In what is surely one of the larger signs that we are entering the post-pc era, HP announced today that it is discontinuing all future WebOS devices (palm is now officially dead) and more…. HP is planning a sweeping overhaul of its businesses, agreeing to buy Autonomy Corp. for $10.3 billion and weighing a breakup that would unravel the much-debated Compaq Computer Corp. purchase.

Autonomy shareholders will receive $42.11 a share, Palo Alto, California-based Hewlett-Packard said in a statement. That represents a 64 percent premium over Autonomy’s closing share price yesterday. Hewlett-Packard also said it’s considering spinning off its PC division and that it will discontinue products that run WebOS software. Hewlett-Packard shares dropped after the company issued forecasts that missed estimates.

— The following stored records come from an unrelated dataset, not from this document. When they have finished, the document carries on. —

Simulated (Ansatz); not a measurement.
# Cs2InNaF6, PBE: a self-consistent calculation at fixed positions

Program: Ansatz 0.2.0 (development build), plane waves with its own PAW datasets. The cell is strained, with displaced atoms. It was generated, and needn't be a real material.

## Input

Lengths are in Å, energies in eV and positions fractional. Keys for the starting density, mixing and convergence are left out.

Chief Executive Officer Leo Apotheker, who took the helm at Hewlett-Packard in November, is lessening the company’s reliance on PCs as consumer demand wanes and Apple Inc. lures buyers to its iPad. He’s also expanding in so-called cloud services, which help customers handle computing tasks over the Internet.

“Their focus is on being more of a software and services company and not dependent on the hardware businesses,” said Michael Gartenberg, an analyst at Stamford, Connecticut-based Gartner Inc. “The hardware business has become a difficult business. In many ways it’s a commodity-driven business. This is a major strategic shift for HP.”

By discontinuing WebOS products, Apotheker is backtracking on a strategy he announced just five months ago to put WebOS software on every Hewlett-Packard computer. The operating system runs the company’s TouchPad tablet and a range of smartphones.

Former CEO Carly Fiorina acquired Compaq in 2002 for $17.6 billion, making Hewlett-Packard the world’s biggest seller of PCs. Fiorina won shareholder approval for the deal after a proxy fight that pitted her against heirs of the company’s founders.